Workplace conflicts: how to deal with them
Friction with colleagues is a fact of life that must be faced
Face it: You’re going to have conflicts in the workplace. They’re unavoidable. But if you keep these simple – albeit difficult to act on – rules in mind, you’ll learn to navigate conflict more productively. 1. Stay focused on the most essential objectives. It’s easy to become aggravated by other people’s actions and forget what you were trying to achieve in the first place.
2. Don’t fight over things that don’t matter.
3. Build an empathetic understanding of others’ points of view.
4. Adhere to the old adage: Keep your friends close, and your enemies closer. People naturally like pleasant interactions and seek to avoid discomfort. Consequently, we tend to shun those with whom we’re having disagreements. Bad idea. You cannot know what others are thinking or doing if you don’t engage with them.
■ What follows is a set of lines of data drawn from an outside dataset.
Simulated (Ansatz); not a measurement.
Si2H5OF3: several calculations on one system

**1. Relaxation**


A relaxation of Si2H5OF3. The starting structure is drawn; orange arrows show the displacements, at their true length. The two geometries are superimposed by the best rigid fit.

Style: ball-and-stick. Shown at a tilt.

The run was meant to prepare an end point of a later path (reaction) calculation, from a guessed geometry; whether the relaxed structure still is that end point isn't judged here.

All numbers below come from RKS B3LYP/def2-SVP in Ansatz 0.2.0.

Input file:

5. Use humour to defuse difficult situations. For example, when Ronald Reagan ran for president of the United States, he was (at the time) the oldest person to have ever been a candidate for that office. During the 1984, Kansas City debate with the Democratic candidate, Walter Mondale, one of the questioners asked Reagan if he thought age would be an issue in the upcoming election. His reply? “I am not going to exploit, for political purposes, my opponent’s youth and inexperience.”